May 14, 2003

Borland and Ox output parsing

Thanks very much to Patrick of OnlyTheBestFreeware fame for providing sample output for both Borland C++ 5.5.1 and Ox 3.20. I've decided (for the moment) to add built-in support for Borland C++ and have checked that custom parsing supports Ox.

So, Borland C++ messages are now handled by default using this regular expression:

(Error|Warning) ((E|W)[0-9]{4} )?(?U)(?P<f>.+) ((?P<c>[0-9]+) )?(?P<l>[0-9]+): [^\s]

This assumes that error or warning codes always start with E or W and are followed by four digits. If you know different, then obviously let me know. This one regular expression matches both the error and warning formats from GCC, and also the error output from the borland resource compiler. I'm beginning to really like regular expressions - I've never had much cause to use them in anger before.

Does anyone who is more experienced at regular expressions have any suggestions for improvements here?

For those not familiar with regular expressions, I'll provide a quick explanation of the large expression above. I'm not going to explain actual regular expression syntax - that is too much information for here. I'll assume that from my description of the functional blocks of the expression you can figure the rest out. First let me show you some trimmed example messages:

Borland C++ Error: Error E2034 main.cpp 207: message...
Borland C++ Warning: Warning W8070 main.cpp 208: message...
Borland Resource Compiler Error: Error resources.rc 14 18: message...

So, the first thing we notice is that all messages begin with either "Error" or "Warning". We can match either of these by using: (Error|Warning)

Next, in the C++ messages there is an error or warning code, which takes the form of E or W followed by four digits. So we build a simple bit of regular expression that matches that:

The resource compiler message doesn't have one of these codes, so we need to make it an optional match. Notice also that if it is present, there is an extra space to be matched before the next item in the string. We add the space, and make the entire phrase optional:
((E|W)[0-9]{4} )?

After this comes a special PCRE processing instruction. (?U) tells PCRE that expressions from here on in should be un-greedy. Without this flag, the resource compiler column number becomes part of the filename because the filename match is greedy. This means that it matches as much as it can. By turning on un-greedy mode, it lets the next expression match the column number before we get to the line number. This took me a while to work out and is, at least I think so, pretty damn smart - if a bit difficult to get your head around. The reason that this is partway through the expression is that putting it at the start causes the E or W code to become part of the filename for some reason. I'm too tired to get my head around why!

Next comes the filename, which we want to attach a "name" to so that we can pluck it out of the regular expression easily later. In PCRE, the library that PN is using for this, names are attached to phrases in the same way that it can be done with python: begin a group with the standard bracket, and then include ?P<name>. We don't bother limiting the filename to any particular characters, it can include most things, so we just match "one or more characters": .+.

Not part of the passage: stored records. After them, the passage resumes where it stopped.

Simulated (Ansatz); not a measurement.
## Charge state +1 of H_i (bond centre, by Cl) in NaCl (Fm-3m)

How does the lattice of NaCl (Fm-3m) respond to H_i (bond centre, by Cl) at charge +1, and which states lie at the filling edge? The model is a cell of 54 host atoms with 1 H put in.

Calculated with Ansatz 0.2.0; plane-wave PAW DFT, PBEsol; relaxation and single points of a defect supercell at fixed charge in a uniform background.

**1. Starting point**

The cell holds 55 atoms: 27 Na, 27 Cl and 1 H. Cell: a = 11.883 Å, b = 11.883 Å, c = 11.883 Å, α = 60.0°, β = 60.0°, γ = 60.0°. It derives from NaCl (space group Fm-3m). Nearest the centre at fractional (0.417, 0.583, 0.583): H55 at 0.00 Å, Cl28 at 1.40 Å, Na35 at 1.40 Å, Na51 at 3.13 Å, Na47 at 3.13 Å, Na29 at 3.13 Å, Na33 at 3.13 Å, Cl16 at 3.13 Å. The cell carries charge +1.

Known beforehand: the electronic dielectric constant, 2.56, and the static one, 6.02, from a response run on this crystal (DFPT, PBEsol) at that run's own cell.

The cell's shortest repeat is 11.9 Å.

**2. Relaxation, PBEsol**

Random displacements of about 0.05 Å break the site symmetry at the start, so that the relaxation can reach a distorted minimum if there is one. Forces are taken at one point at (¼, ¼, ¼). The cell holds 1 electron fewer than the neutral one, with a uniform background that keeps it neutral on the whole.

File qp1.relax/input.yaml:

I won't describe all of the rest because it's pretty similar - there's an optional match for the column number included in the resource compiler output and then a match for the line number. Both line number and column number are named with "l" and "c" respectively.

Ox messages, which take the general form:

filename (line): message

can be handled simply with:

%f \(%l\): .

I'm basing my decisions for default inclusion on whether the scintilla output lexer currently supports an output format or not. Borland errors (and in fact ones almost the same as the Ox ones) are currently supported by scintilla - which means that I can use Scintilla as an indication of which format to parse.

In cases where scintilla does not support the format with its own built-in error lexer, in order for the error to be recognised as a hotspot the regular expression based lexer needs to be used so these will currently not be "built-in" to PN. I will provide a page on the website with common output formats so that people don't need to work them out themselves.

Whew! There's a devlog entry and a half for you! My thanks again to Patrick for so quickly responding with output examples.

Posted by Simon at May 14, 2003 10:24 PM

Glad I could help! I think it's okay to natively support Borland C++ (very well known and widely used), but let users create their own parser for Ox (hardly know and only used in academia).

Thanks for explaining these horrific Perl regular expressions; I understand half of it now ;-)


P.S. I've posted some more compiler output in the 'request for help' thread.

Posted by Patrick at May 15, 2003 9:30 AM

"This assumes that error or warning codes always start with E or W and are followed by four digits."

As far as I know and could check it, this is indeed correct.

Posted by Patrick at May 16, 2003 8:57 AM